Creating the webapp#
First, you need to create a Bokeh webapp. You will use the empty Bokeh template and generate a Bokeh webapp named:
Your first webapp
, as shown in Fig. 1 and
2.
Once the webapp is created, you will land on an empty webapp. To be able to edit code, you have to select the “Settings” tab. This window comprises two parts. Usually, the left part is where we enter the code, and the right part is dedicated to the preview of the webapp, as shown in Fig. 3.
On the right side, there are four tabs, allowing you to switch to:
Preview mode: default opened tab.
Python editor: to have two different views of your code.
Log: helpful in debugging when something goes wrong. If you do not see your logs, click on the “Refresh log” button to update the log window.
Settings: to configure the webapp, like the code environment used for the webapp.
Sketching the webapp#
The webapp will consist of a title, a text (to explain the purpose of the webapp), a multi-select object (for selecting the countries), and a plot. This tutorial will also focus on good practices, like single responsibility, forbidding the usage of global variables, and so on.

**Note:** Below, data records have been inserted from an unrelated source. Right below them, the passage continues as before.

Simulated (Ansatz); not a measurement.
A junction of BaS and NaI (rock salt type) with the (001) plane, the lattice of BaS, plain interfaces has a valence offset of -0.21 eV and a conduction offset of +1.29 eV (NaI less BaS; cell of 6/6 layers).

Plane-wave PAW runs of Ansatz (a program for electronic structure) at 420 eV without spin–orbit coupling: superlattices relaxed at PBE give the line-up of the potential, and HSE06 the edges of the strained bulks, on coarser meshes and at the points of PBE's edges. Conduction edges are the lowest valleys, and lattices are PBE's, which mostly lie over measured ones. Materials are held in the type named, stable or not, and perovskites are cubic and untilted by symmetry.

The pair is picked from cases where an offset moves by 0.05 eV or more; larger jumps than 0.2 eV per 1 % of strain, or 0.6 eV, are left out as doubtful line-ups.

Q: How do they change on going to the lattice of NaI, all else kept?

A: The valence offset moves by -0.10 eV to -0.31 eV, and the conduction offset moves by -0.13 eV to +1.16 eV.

Import package and set up the application#
First, you will need some data, so you have to use the dataiku
package. All along this tutorial, you will need some
other packages/components, and you will include them all at once. After importing the libraries, you will create a
function to render the application’s title. You will also make a description of the application. And finally, you will
define a function for the application creation and call it to render the webapp, as shown in
Code 1. The emphasized line is the place to write code for reading data. You will do it just
after.
import dataiku
from bokeh.io import curdoc
from bokeh.models import Div, MultiSelect, ColumnDataSource, FactorRange
from bokeh.plotting import figure
from functools import partial
from bokeh.layouts import layout
def add_title():
"""
Create the title for the application.
:return: The title object.
"""
title = Div(text="""<h1>Total Sales by Country</h1>""",
style={'backgroundColor': '#5473FF',
'color': '#FFFFFF',
'width': '98vw',
'margin': 'auto',
'textAlign': 'center'})
return title
def add_text():
"""
Create a description of the application.
:return: The text object.
"""
text = Div(text="This graph allows you to compare the total sales amount and campaign influence by country.",
sizing_mode="stretch_width",
align="center")
return text
def application():
"""
Create the application.
"""
title = add_title()
text = add_text()
app = layout([title, text])
curdoc().add_root(app)
application()
Providing data#
To use the dataset, you must read Orders_by_Country_sorted
with the dataiku
package,
as shown in Code 2. Reading the dataset will slightly modify the function
application()
(Code 2 replaces the emphasized line in
Code 1).
# READ DATASET
dataset = dataiku.Dataset("Orders_by_Country_sorted")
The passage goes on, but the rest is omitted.